At a bar called dEcORa in Covington, Kentucky, more than a dozen young Republicans gathered on a recent evening and described a deepening sense of buyer’s remorse with the president they helped elect in 2024. Their conversation, which stretched over beers and brightly colored cocktails beneath the bar’s spray-painted concrete pillars, revealed a generational fracture inside the GOP as the party edges toward a post-Trump future.

Nathaniel Showalter, a 34-year-old who voted for Trump, said he now finds himself counting the days until the president leaves office. “I absolutely do not regret voting for Trump in 2024,” Showalter said. “I can’t wait for him to get out of office.”

That sentiment echoed around the room. Logan Edge, 26, said Trump has allowed the Republican establishment he once vowed to dismantle to swallow him. “The Republican Party has a way of consuming their candidates,” Edge said. “Whether you’re a Trump, a Mike Pence, a Marco Rubio — it doesn’t matter. The party will swallow you.” He still plans to vote Republican but no longer feels any personal loyalty to Trump.

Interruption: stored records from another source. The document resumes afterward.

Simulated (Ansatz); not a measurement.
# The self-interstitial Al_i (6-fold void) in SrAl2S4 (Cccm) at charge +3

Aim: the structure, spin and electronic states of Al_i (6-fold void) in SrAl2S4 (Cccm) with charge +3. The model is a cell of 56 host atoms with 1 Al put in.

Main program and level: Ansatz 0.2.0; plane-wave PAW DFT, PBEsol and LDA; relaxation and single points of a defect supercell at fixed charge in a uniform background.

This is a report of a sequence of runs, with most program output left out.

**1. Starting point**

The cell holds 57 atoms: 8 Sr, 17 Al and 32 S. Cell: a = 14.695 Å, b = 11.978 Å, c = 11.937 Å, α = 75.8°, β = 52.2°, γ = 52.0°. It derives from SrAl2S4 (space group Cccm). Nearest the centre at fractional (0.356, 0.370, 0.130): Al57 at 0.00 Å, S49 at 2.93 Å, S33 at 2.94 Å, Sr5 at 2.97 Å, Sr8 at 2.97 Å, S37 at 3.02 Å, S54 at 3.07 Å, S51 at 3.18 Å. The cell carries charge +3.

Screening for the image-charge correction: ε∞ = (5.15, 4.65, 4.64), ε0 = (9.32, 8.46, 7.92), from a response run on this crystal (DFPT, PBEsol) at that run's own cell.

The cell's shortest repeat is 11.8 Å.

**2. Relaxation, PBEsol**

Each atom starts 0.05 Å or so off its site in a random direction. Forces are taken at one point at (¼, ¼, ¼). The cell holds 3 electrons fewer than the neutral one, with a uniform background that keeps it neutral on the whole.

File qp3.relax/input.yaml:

Several of the young voters singled out the U.S.-led war against Iran as the moment their disillusionment crystallized. Elijah Drysdale, 27, who served in the U.S. Army in Afghanistan, described the conflict as a betrayal of Trump’s anti-war promises. “That was the last straw,” Drysdale said. Henry Hecht, a 27-year-old who had been a vocal Trump supporter, said he was drawn to Trump’s 2016 slogan calling for an end to endless wars. “He got elected and it’s like he just forgot about that,” Hecht said.

The group also expressed anger over Trump’s decision to endorse former state Attorney General Daniel Cameron over Rep. Thomas Massie in Kentucky’s Senate primary. Massie, a libertarian-leaning conservative popular with younger voters, lost the primary on May 20. John Wardrop, 33, said Trump’s intervention cost him a supporter. “The way he did Massie, the way he did Gaetz, the way he did Bob Good — it’s a pattern,” Wardrop said. “He’s getting rid of the people who actually have principles.”

Michael Gartman, 34, said he wishes Vice President JD Vance, former presidential candidate Robert F. Kennedy Jr., and conservative activist Charlie Kirk were not tethered to the Trump White House because he believes their ideas could outlast Trump’s brand. “Trump has done a lot of good for the conservative movement,” Gartman said. “But I have no idea who’s going to replace him.”

The frustration inside dEcORa contrasted with the views of older Republicans in the area. Ed Gallrein, a 72-year-old retired insurance salesman and former county GOP chair, said he remains “highly” supportive of Trump. “I don’t have the same concerns that some of our younger members have,” Gallrein said. He expressed hope that the next Republican presidential nominee would be Vance or Florida Gov. Ron DeSantis but was not ready to move on from Trump.

Andrew Cooperrider, 37, who also voted for Trump, said he doubts the GOP can win again without the president’s coalition but worries the party is not building a bench. “He’s made the Republican Party into what he wants,” Cooperrider said. “But when that’s gone, what do you have?”

The Covington conversation unfolded against a backdrop of broader signs of eroding support for Trump among young and Hispanic voters, as polls have shown. The young Republicans in the room made clear they are not leaving the party. But their patience with its current leader has worn thin, and the search for what comes next has already begun.